Side Note: The agreement allows for free trade of labor, goods, and investments, allowing for immigration back and forth for labor purposes (cheap labor which Trump blames for the loss of millions of American jobs) and for the free trade of goods back and forth without import tariffs (cheaper materials and inputs). NAFTA also allows companies like Ford to relocate plants to Mexico and ship its cars back to the US with minimal taxes, while keeping the more highly skilled and automated tasks here in their U.S. factories.

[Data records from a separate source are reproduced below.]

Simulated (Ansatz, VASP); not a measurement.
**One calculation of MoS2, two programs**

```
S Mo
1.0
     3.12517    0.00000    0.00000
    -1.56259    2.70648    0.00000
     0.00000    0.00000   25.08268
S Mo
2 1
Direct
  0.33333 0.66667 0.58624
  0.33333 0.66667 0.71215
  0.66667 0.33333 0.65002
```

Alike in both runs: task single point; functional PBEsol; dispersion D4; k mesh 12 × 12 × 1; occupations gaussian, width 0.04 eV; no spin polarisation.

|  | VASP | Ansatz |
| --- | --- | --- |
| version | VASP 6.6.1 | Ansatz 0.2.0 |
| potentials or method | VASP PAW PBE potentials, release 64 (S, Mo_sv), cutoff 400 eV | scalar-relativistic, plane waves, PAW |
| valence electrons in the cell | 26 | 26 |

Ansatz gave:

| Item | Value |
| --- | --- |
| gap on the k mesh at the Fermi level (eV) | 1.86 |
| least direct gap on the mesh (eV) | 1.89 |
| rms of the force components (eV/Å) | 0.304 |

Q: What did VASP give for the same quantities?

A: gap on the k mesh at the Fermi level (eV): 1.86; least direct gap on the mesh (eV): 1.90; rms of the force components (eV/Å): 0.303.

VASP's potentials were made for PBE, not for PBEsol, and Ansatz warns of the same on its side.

Large-Scale Immigration Reform

Whether a tangible wall is built along the US/Mexican border or stricter/reformed immigration laws are introduced (or both), several industries that benefit from the labor of undocumented workers could take a hit. According to the Pew Research Center, there were 11.1 million unauthorized immigrants in the US in 2014, accounting for 3.5% of the nation’s population.

Minimum Wage Hikes

Also important to note, four states voted in favor of a minimum wage increase, which may impact your bottom line. Trump has expressed opposition to a minimum wage hike on the federal level, but business owners in Arizona, Colorado, Maine and Washington will have to increase their minimum wages by 2020. Arizona’s minimum wage will increase from $8.05 to $12, Colorado’s from $8.31 to $12, Maine’s from $7.50 to $12 and Washington’s from $9.47 to $13.50. As more low income jobs offer higher wages, this can put upward pressure on other employees’ wages as other job offerings become more competitive.

Wrap Up

At this point, there is still a lot of uncertainty and any positive or negative outcomes that will result from his policies are entirely speculation. As with any election, nothing the candidate campaigned on is set in stone. We will have to wait and see.